The policemen took us to a room with a large table and said: “Put all your books here on this table.” Usually our money got confiscated, but hardly ever the books. This was obviously something else. More policemen came into the room, and ignoring our presence they started to go through variety of the books we placed on the table. At least six policemen examined Srila Prabhupada’s books in great detai,l until finally one said: “Well, I have the Nectar of Devotion, but I don’t have yet the Bhagavad Gita.”

Another police man said: "I have the Gita, but I take the Krsna Book.”

We looked at each other, and Haraka got a big smile on his face. Finally it was revealed that while being reported to the police, the original local police unit who was about to pick us up was contacted by this police station, who heard the whole exchange in their radio, and being all readers of Srila Prabhupada’s books, they took over, picked us up and drove us to their police station, only to be able to buy more books in peace.  As matter of fact they bought ALL books we had, and drove us then politely to our sankirtan van back, wishing us good luck while cautioning us not to make this incident public.


On another occasion, this time alone, I distributed in a very small town in midst of a mountain range in South Germany. I loved that town, somehow those few people I met there always bought many books. But unfortunately that day I was noticed by a small policeman who started to follow me. Trying to hide in the few available side streets, I avoided the main market place, still distributing some books on the way. But the man was persistent. He knew the town well, there was no place to hide.

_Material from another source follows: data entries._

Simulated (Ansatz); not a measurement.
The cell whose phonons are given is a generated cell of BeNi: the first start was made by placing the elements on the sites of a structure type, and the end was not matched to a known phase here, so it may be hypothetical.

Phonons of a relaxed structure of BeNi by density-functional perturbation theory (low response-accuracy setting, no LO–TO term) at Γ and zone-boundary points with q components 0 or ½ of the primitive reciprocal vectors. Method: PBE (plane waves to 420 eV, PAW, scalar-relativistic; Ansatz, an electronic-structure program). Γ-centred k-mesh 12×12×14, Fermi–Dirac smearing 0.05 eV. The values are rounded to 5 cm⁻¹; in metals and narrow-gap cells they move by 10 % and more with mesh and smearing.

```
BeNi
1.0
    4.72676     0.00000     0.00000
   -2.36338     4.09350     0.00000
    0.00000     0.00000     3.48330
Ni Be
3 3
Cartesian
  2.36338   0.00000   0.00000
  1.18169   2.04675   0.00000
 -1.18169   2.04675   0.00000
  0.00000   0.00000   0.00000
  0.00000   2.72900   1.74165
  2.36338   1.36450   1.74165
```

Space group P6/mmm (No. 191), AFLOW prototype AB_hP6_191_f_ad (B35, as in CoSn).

Finally I decided to go for frontal confrontation. I turned around and with a sheepish smile I offered the man a book. He looked into my eyes and said: “Where is your car?”

Not willing to have my car being searched by police, I answered: “I don’t have any car here, I came by train.” He totally ignored my answer, saying: “Of course you have your car here, it’s usually standing on the small parking lot behind the market place.”


There was no way to cheat this man, and so I led him to my sankirtan van. As soon I opened the car, to my great surprise he jumped in, crawled in the back seat and started to open the boxes with books standing behind.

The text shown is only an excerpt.